By Tim Worstall, Forbes

It looks as if Greece’s problems over trying to reach a debt deal have just got rather worse. For we’ve the IMF and the Eurogroup operating as a pincer movement to tell the Greeks that they can’t have a quick deal. Meaning that the odds of their running out of cash to keep the bills paid before a comprehensive deal is reached have just gone up. Unless, of course, they decide to abandon their red lines and simply concede everything that the troika is demanding. Which is the point and purpose of the negotiating tactic of course.

Recall the basic position. Greece has a vast debt burden, one they’ve not really got much chance of repaying. Although it is true that the concessionary terms they’re getting from the official creditors represented by the troika (the EU itself and the eurozone governments as the Eurogroup, the ECB and the IMF) mean that the burden in cash flow terms is nowhere near as bad as the headline numbers suggest.

Everyone’s also pretty sure that Greece is going to need a third bailout at the end of this summer: it’s not going to be possible for it to return to the commercial markets and be able to finance itself that way. OK, but in the interim, while people try to figure out what that comprehensive deal should be they need the cash to simply keep the place running. And that needs to come from the last part, the last tranche, of the second bailout deal. There’s about €7 billion or so still to come from that. And that almost certainly would allow Greece to carry on until the conclusion of the larger deal.

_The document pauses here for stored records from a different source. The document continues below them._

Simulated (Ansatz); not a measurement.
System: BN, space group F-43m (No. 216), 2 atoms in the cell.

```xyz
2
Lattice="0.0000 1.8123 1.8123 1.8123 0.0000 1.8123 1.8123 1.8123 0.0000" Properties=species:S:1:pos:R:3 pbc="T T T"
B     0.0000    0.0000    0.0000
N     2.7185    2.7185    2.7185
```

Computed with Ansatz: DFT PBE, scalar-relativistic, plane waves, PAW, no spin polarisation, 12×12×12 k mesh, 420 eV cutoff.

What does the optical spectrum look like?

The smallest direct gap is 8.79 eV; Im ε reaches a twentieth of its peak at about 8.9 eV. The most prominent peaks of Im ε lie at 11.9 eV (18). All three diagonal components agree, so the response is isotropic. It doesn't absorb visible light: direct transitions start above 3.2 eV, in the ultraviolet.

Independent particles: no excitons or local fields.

However, the troika is demanding that Greece do certain things to gain that last tranche. Certain things that Syriza was specifically elected to oppose. Which is a bit of a problem really. And now we’ve got the news that the IMF will not allow some partial, quick and easy, deal just to allow the situation to stumble on a little longer. It must be a comprehensive deal, even to get that last tranche of the second set of the money:

The International Monetary Fund has ruled out striking a “quick and dirty” deal with Greece, after European leaders failed to reach an agreement over the country’s future at a summit in Riga on Friday.

As Greece’s senior creditor, there have been fears the IMF is ready to pull the plug on another financial aid package unless a “comprehensive” agreement is reached with Athens soon.

Fund chief Christine Lagarde dismissed the prospect of a partial release of bail-out cash that would keep Greece solvent up until the autumn.

“It has to be a comprehensive approach, not a quick and dirty job,” Ms Lagarde told an audience in Rio.

So far so bad for Greece. But then we also learn that the Eurogroup will not release partial funds either. It must be a deal that the IMF will approve, or it will be nothing:

European leaders have told Greece there will be no deal to release desperately needed bailout aid without approval from the more hardline International Monetary Fund, setting up a stand-off that could leave cash-strapped Athens without funds well into June.

The message, delivered by Angela Merkel, the German chancellor, to Alexis Tsipras, her Greek counterpart, at a private meeting in Riga, Latvia’s capital, as well as by lower-level European officials to their Greek interlocutors, comes as the IMF has been weighing whether to withhold its €3.6bn portion of the €7.2bn bailout tranche Athens needs to avoid default.

That’s a quite lovely pincer movement there actually, an example of good game theory that Yanis Varoufakis might well enjoy (for he is a researcher into game theory) as an intellectual effort if it weren’t actually directed at him in his job as Greece’s finance minister in charge of these negotiations.

And this also explains why the Eurogroup was so keen to have the IMF involved in the bailout itself. It’s no secret that European Union negotiations go to the wire and then end up being resolved by rather shabby little back room deals at the last moment. And the harder line (Finns, Germans and so on) governments in the eurozone were really very keen indeed that this didn’t happen again. So, bring in the IMF, an organisation not subject to EU politics and politiking, and that will put some backbone into the negotations.

As has just been shown has happened. Greece now has to offer a full deal to get that last tranche. For the IMF won’t release funds without one and the Eurogroup won’t release without the IMF.

The odds on a Greek default or a Greek cave in to the troika’s demands have just gone up. For there’s not much else left if this negotiating technique among the troika holds.